The Slatest

Times Square Is Apparently Being Ruined by Topless Women and Butt Photography

That’s a top-notch “I paid this lady to stand next to me” smirk.

Don Emmert/AFP/Getty

In recent decades Times Square has famously turned from a den of sex perversions and pornography into a mecca of family musicals and buying stuff for your kids. Its constant foot traffic has also made it a mecca for street “performers” who basically do nothing and ask you to pay for pictures of them doing it, performers such as the people dressed as cartoon characters who keep getting arrested for fighting with tourists, police officers, and each other. And apparently the newest trend in street performance is topless women called “desnudas” who paint over their nipples and then charge passersby for posed pictures.

Most of these women’s clients, if news photos are any indication, are young men for whom the women seem to be acting as something of a mobile strip club. From the New York Daily News:

The women … were overheard saying “What’s up, baby? Take a picture.” Others simply pointed their butts at cameras and then put their hands out for money — usually $5.

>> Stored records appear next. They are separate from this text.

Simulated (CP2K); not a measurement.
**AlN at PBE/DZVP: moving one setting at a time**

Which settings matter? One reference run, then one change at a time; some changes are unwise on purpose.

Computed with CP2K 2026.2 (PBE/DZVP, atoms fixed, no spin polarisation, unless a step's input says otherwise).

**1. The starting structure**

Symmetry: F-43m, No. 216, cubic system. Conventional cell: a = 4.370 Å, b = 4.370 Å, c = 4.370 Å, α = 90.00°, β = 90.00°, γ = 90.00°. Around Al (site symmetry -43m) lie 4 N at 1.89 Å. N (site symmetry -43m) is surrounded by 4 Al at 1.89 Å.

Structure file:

Sounds like a good business model! City politicians, however, are not happy about butt photography’s intrusion into the Disney-fied Times Square family tourist environment. The problem is that being topless is legal and so is panhandling, which leaves officials without an obvious way to stop people from panhandling while topless. Mayor Bill DeBlasio has suggested shutting down Times Square’s pedestrian plazas completely as a workaround that would reduce the area in which panhandlers could do their thing, a plan that seemed like an overraction until state senator Ruben Diaz Sr. showed everyone what an overreaction really looks like by proposing a ban on all public nipple exposure by anyone, male or female, in the entire state of New York with exceptions only for breastfeeding, swimming, and performing in a “play, exhibition, show, or entertainment.”

To state the obvious, the situation has a nice fatalistic symmetry to it. From low-rent sex transactions Times Square came, and to low-rent sex transactions it will maybe return. I’ll tell you one thing, though: If Ruben Diaz Sr. outlaws jogging while shirtless, only outlaws will jog while shirtless, and I’ll be one of those outlaws. Some ideals are more important than the petty laws of men.